Growing up, I was definitely what you would call a "tomboy." Still am. I love who I am now, but have not always loved the assumptions people made about me when they looked at my clothing or behavior. Here are nine confessions of a lifelong tomboy:
1. I'm not gay.
Let's just go ahead and get this one out of the way. I'm not sexually attracted to women. I know this is a shocker to family and friends alike, and that you probably thought the childhood friend I used to play with every day would end up being my secret lover (I actually had someone tell me that), but it's true, I like boys. And yes, although I did play softball in high school, I am still not gay. Some tomboys are gay and there is absolutely nothing wrong with that, but it is possible to be a tomboy and not be gay. Just like it's possible to play softball and not be gay.
2. I never wanted to be a boy.
This one might confuse people, but it's true and I'll get to the confusing part in a minute. Now don't get me wrong; I would absolutely love to just get out of bed, throw on a t-shirt and jeans and some bomb-ass Jordans and head out the door, but I can't do that. I'm not saying I do much more than that, but unfortunately, there are just things a girl can't go without doing. (Shampoo and conditioner, anyone?)

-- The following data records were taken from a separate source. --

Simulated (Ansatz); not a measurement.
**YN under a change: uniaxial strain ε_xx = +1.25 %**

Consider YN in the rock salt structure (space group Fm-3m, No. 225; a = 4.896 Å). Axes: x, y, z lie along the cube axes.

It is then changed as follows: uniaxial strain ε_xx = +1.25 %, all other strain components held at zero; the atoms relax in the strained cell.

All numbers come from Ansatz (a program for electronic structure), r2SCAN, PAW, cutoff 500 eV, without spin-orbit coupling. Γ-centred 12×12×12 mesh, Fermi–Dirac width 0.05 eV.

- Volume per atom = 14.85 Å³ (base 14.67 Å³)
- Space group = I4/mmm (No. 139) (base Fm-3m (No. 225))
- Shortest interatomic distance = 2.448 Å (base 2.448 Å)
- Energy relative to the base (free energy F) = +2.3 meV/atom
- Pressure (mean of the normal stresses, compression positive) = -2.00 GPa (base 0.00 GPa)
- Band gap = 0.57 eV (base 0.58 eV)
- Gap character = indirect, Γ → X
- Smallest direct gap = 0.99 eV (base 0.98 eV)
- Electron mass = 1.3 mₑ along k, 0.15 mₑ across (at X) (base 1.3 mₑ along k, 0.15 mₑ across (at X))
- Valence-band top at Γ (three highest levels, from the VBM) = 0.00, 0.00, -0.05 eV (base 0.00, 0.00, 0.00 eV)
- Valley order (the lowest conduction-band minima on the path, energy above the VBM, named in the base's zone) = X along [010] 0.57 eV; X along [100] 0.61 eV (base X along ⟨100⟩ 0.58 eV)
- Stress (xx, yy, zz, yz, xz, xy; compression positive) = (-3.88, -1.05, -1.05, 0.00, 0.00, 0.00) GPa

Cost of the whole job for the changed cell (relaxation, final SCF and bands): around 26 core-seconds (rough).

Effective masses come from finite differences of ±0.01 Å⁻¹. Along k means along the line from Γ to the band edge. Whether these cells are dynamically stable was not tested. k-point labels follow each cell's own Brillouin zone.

3. I liked Barbies and baby dolls and playing house.
OK, now this part tends to confuse people. Growing up, I had friends who were girls -- little girls who liked to play with Barbies and baby dolls and play house. In order to get these friends to do what I wanted to do -- like play tag or Nintendo or have races or climb trees -- I would often have to give into what they wanted to do. And if I'm being honest, I actually enjoyed playing with dolls. I mean, getting a Cabbage Patch doll Christmas morning was an absolute must for an '80s child, and I loved it!
But this is where people get confused, so pay attention: I never wanted to be Barbie. I chose Ken every time. Same goes for playing house; I was never the mother or the daughter; I was always the dad or the son. I related more to Ken or the male roles than I did to Barbie or the female roles. It was easier for me to be the boy and like playing sports and going fishing and various other "manly" things, than it was for me to be the girl and pretend to like pink dresses and makeup and white, glittery ponies. I just didn't get it.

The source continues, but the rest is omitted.